In a nutshell, I need to be able to run a document term matrix from a Twitter dataset within an XGBoost classifier. I have completed the document term matrix, but I am missing some key part of preparing the DTM and putting it in a format that the model will accept. I know that you have to convert the DYM back to a data frame, and then you have to create the "training" and "testing" partitions. Can someone put me on the right track as far as the code that I am missing?

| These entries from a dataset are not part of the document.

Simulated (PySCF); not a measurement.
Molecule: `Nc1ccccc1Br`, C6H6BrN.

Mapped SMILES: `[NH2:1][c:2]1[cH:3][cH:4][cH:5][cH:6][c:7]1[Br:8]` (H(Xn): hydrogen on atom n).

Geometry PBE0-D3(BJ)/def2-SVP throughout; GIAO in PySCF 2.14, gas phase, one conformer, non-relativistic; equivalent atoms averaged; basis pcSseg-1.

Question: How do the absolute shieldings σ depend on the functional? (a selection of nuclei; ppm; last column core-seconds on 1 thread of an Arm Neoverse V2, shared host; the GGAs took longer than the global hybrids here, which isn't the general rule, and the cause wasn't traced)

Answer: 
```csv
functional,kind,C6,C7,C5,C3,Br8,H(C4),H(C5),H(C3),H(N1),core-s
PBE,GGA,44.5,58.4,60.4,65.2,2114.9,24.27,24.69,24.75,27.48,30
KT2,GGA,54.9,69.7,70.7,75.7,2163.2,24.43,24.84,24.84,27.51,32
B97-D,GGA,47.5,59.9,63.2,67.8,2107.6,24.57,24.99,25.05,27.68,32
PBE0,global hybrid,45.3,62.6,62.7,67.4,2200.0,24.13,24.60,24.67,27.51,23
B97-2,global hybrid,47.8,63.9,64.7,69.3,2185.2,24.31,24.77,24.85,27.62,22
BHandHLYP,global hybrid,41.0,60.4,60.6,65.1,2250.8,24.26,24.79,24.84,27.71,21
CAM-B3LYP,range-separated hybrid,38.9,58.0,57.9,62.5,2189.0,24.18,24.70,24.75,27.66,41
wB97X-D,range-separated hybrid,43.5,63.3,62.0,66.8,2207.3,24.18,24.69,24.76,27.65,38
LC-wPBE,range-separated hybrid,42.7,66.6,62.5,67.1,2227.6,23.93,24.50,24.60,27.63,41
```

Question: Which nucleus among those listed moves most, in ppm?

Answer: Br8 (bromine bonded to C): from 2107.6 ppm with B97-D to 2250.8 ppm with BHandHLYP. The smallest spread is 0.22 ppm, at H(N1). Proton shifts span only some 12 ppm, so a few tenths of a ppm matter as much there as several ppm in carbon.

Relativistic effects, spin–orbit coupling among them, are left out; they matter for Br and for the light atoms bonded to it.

Here is the code for the Natural Language Processing part:
setwd('C:/rscripts/random_forest')
dataset = read.csv('tweets_all.csv', stringsAsFactors = FALSE)
library(tm)
corpus <- iconv(dataset$text, to = "utf-8")
corpus <- Corpus(VectorSource(corpus))
inspect(corpus[1:5])
corpus <- tm_map(corpus, tolower)
corpus <- tm_map(corpus, removePunctuation)
corpus <- tm_map(corpus, removeNumbers)
cleanset <- tm_map(corpus, removeWords, stopwords('english'))
#my_custom_stopwords <- c("ââ¬\u009dpotus", "Ã\u009dÃ", "Ã\u009djoebiden", "Ã\u009dand", "Ã\u009dhillary", "ââ¬Å¾Ã")
#cleanset <- tm_map(corpus, removeWords, my_custom_stopwords)
removeURL <- function(x) gsub('http[[:alnum:]]*', '', x)
cleanset <- tm_map(cleanset, content_transformer(removeURL))
cleanset <- tm_map(cleanset, stripWhitespace)
cleanset <- tm_map(cleanset, removeWords, c('Ã\u009dhillary','ââ¬Å¾Ã','ââ¬Å¡Ã','just','are','all','they'))
tdm <- TermDocumentMatrix(cleanset)
tdm <- as.matrix(tdm)
Here is the code that I found to use for the XGBoost classification model. It is currently written to accommodate a different dataset (i.e. mushroom data), but I was going to recycle this code to use with my document term matrix from my text mining.
library(caret)
library(xgboost)
install.packages('e1071', dependencies=TRUE)
mushroom_data$cap.shape = as.factor(mushroom_data$cap.shape)
newvars <- dummyVars( ~ cap.shape + cap.surface + cap.color + bruises + odor + gill.attachment + gill.spacing +
gill.size + gill.color + stalk.shape + stalk.root + stalk.surface.above.ring +
stalk.surface.below.ring + stalk.color.above.ring + stalk.color.below.ring+
veil.color + ring.number + ring.type + spore.print.color+ population+
habitat ,data=mushroom_data)
newvars <- predict(newvars, mushroom_data)
cv.ctrl <- trainControl(method = "repeatedcv", repeats = 1,number = 4,allowParallel=T)
xgb.grid <- expand.grid(nrounds = 40,eta = c(0.5,1),max_depth = c(7,10),gamma = c(0,0.2),colsample_bytree=c(1),min_child_weight=c(0.1,0.9))
xgb_tune <-train( newvars , mushroom_data$class,
method="xgbTree",
trControl=cv.ctrl,
tuneGrid=xgb.grid
)
pred = predict(xgb_tune,newvars)
mushroom_data$labels[mushroom_data$class=="e"] = 1
mushroom_data$labels[mushroom_data$class=="p"] = 0
mtrain <- xgb.DMatrix(data = newvars , label = as.matrix(mushroom_data$labels))
result_model <- xgboost(data = mtrain ,max_depth = 7, eta = 1, nthread = 4, nrounds = 40, objective = "reg:logistic", verbose = 1)
pred <- predict(result_model, mtrain)
pred[pred<0.5] = 0
pred[pred>0.5] = 1
joined = data.frame(mushroom_data$labels,pred)
joined_diff = joined$mushroom_data.labels- joined$pred
sum(joined_diff)
Can someone please show me how to place my DTM appropriately into the XGBoost code? I can provide the dataset as well.